Torts/Personal Injury,
Government,
Constitutional Law
Aug. 1, 2025
Tiny truths and giant lies: Where satire ends and defamation begins
Satire gets a pass. Lies don't. When South Park put Trump in bed with Satan, no one sued. But Candace Owens' "investigation" into Brigitte Macron's identity sparked a defamation case in Delaware. Here's why.





Arash Homampour
Sole Shareholder
The Homampour Law Firm PC
15303 Ventura Blvd.
Sherman Oaks , CA 91403
Phone: (323) 658-8077
Fax: (323) 658-8477
Email: arash@homampour.com
Southwestern Univ SOL; Los Angeles CA
Arash Homampour, of the Homampour Law Firm, is a trial attorney who represents individuals in catastrophic injury/wrongful death, employment and insurance bad faith matters throughout California.

In July 2025, South Park's season premiere, "Sermon on the 'Mount,'" presented what may be the most provocative political satire in recent television history. The episode depicted President Donald Trump engaged in graphic sexual acts with Satan, joked about Trump appearing on the "Epstein list," and culminated in a fictional storyline where Trump sues the show's creators for $5 billion.
Despite its deliberately provocative content, no defamation lawsuit followed. That silence speaks volumes about the First Amendment's sweeping protection for political satire.
In contrast, French President Emmanuel Macron and his wife, Brigitte (France's First Lady) filed a defamation suit against conservative American commentator Candace Owens because her statements were not jokes. They were framed as factual revelations: that Brigitte Macron was born a man, assumed her brother's identity, and married a blood relative. Presented to millions as the product of investigative journalism, those claims crossed the legal line from parody into potentially actionable defamation. The couple contends that these defamatory allegations caused reputational harm and emotional distress on a global scale.
This stark divergence exposes a core distinction in defamation law: parody, no matter how outrageous, is constitutionally protected, but calculated lies packaged as journalism are not.
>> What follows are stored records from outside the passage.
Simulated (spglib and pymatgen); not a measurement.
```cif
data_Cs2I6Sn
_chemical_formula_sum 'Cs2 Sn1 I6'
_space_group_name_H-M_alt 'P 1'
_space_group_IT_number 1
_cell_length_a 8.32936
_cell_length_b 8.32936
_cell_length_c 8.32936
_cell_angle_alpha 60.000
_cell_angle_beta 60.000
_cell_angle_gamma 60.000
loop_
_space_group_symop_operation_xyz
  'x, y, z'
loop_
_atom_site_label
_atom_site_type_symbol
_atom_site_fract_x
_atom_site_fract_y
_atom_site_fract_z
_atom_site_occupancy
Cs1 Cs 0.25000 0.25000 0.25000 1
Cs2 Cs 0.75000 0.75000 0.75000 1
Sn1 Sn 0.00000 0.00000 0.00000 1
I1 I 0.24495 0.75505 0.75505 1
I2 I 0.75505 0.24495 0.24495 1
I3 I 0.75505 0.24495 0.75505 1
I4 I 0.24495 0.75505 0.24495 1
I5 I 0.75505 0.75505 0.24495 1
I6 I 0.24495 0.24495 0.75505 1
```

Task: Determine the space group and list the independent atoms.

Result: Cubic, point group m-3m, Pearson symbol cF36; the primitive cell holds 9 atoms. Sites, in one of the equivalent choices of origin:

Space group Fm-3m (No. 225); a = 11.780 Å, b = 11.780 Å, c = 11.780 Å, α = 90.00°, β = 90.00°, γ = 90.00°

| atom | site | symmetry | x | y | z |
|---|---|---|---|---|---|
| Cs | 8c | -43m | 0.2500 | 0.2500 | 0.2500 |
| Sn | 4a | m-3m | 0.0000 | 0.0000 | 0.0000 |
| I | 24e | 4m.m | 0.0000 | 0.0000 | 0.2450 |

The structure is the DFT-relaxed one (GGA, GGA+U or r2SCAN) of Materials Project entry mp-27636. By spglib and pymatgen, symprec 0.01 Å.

The strong shield of satirical
speech protection
Satire enjoys exceptional safeguards under the First Amendment, as courts recognize its value in critiquing public figures and society without fear of reprisal. The logic is simple: when content is clearly exaggerated, absurd, or humorous in a way that no reasonable person would take as factual, defamation claims usually fall apart quickly.
This principle was famously articulated in Hustler Magazine v. Falwell (485 U.S. 46 (1988)), where the Supreme Court protected a satirical ad portraying a public figure in an outlandish, fictional scenario. The court held that such expression serves democratic purposes, like sparking debate, and cannot be stifled unless it masquerades as fact.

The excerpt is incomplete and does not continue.